Did former Polish president Lech Wałęsa write a letter to President Donald Trump expressing "fear and distaste" at his February 2025 meeting with Ukrainian President Volodymyr Zelenskyy? Yes, that's true: On March 3, 2025, Wałęsa shared these sentiments in a post published on Facebook.
An English-translated version of the original post in Polish appeared on Facebook on March 3, 2025, with a caption that read in part:
Former President of Poland Lech Walesa wrote the following letter to Trump.
Your Excellency, Mr. President,
We watched the report of your conversation with the President of Ukraine, Volodymyr Zelensky, with fear and distaste.
Below is how the post appeared on Facebook at the time of this writing:
(Source: Facebook screenshot taken Tue Mar 4 06:54:21 2025 UTC)
Translated versions of the post include variations of "fear and distaste," such as "horror and disgust," but the core of the message remains the same.
Wałęsa published the original post on March 3, 2025. When translated with Google Translate, it read:
After the US decision to suspend supplies to Ukraine, if the answer were in my hands, it would be "Let's do our thing", not a step back. AMEN.
We signed the following text:
Dear Mr. President,
We watched the report of your conversation with the President of Ukraine Volodymyr Zelensky with horror and distaste. We consider your expectations regarding showing respect and gratitude for the material assistance provided by the United States to Ukraine fighting against Russia to be offensive. Gratitude is due to the heroic Ukrainian soldiers who shed blood in defense of the values of the free world. They are the ones who have been dying on the front lines for over 11 years in the name of these values and the independence of their homeland attacked by Putin's Russia.
We do not understand how the leader of a country that is a symbol of the free world can not see this.
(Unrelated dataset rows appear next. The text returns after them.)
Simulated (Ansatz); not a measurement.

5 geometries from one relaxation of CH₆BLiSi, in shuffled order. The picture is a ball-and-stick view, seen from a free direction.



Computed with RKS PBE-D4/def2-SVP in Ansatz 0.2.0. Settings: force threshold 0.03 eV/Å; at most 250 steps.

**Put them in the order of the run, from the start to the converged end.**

We were also horrified by the fact that the atmosphere in the Oval Office during this conversation reminded us of the one we remember well from interrogations by the Security Service and from the courtrooms in communist courts. Prosecutors and judges, commissioned by the all-powerful communist political police, also explained to us that they held all the cards and we held none. They demanded that we cease our activities, arguing that thousands of innocent people were suffering because of us. They deprived us of our freedom and civil rights because we did not agree to cooperate with the authorities and did not show them gratitude. We are shocked that you treated President Volodymyr Zelensky in a similar way.
The history of the 20th century shows that every time the United States wanted to maintain a distance from democratic values and its European allies, it ended up being a threat to itself. President Woodrow Wilson understood this, deciding that the United States would enter World War I in 1917. President Franklin Delano Roosevelt understood this, deciding after the attack on Pearl Harbor in December 1941 that the war in defense of America would be fought not only in the Pacific, but also in Europe, in alliance with the countries attacked by the Third Reich.
We remember that without President Ronald Reagan and American financial involvement, the collapse of the Soviet Union empire would not have been possible. President Reagan was aware that millions of enslaved people were suffering in Soviet Russia and the countries it conquered, including thousands of political prisoners who paid for their sacrifice in defense of democratic values with their freedom. His greatness consisted, among other things, in the fact that he did not hesitate to call the USSR the "Evil Empire" and gave it a decisive fight. We won, and today a monument to President Ronald Reagan stands in Warsaw opposite the US Embassy.
Mr. President, material aid - military and financial - cannot be an equivalent for the blood shed in the name of independence and freedom of Ukraine, Europe, and the entire free world. Human life is priceless, its value cannot be measured in money. Gratitude is due to those who make the sacrifice of blood and freedom. For us, the people of "Solidarity", former political prisoners of the communist regime serving Soviet Russia, this is obvious.
We call on the United States to honour the guarantees it and Great Britain gave in the Budapest Memorandum in 1994, which explicitly stipulates a commitment to defend the inviolability of Ukraine's borders in exchange for Ukraine's surrender of its nuclear weapons. These guarantees are unconditional: there is not a word about treating such aid as economic exchange e.
Wałęsa was one of dozens of Polish former political prisoners who signed off on the latter, The Guardian reported.
Wałęsa was president of the Republic of Poland from 1990 to 1995. According to the World Summit of Nobel Laureates for Peace, he "was awarded the Nobel Peace Prize in 1983 for his efforts to resolve the nation's problems through negotiations and working together without violence."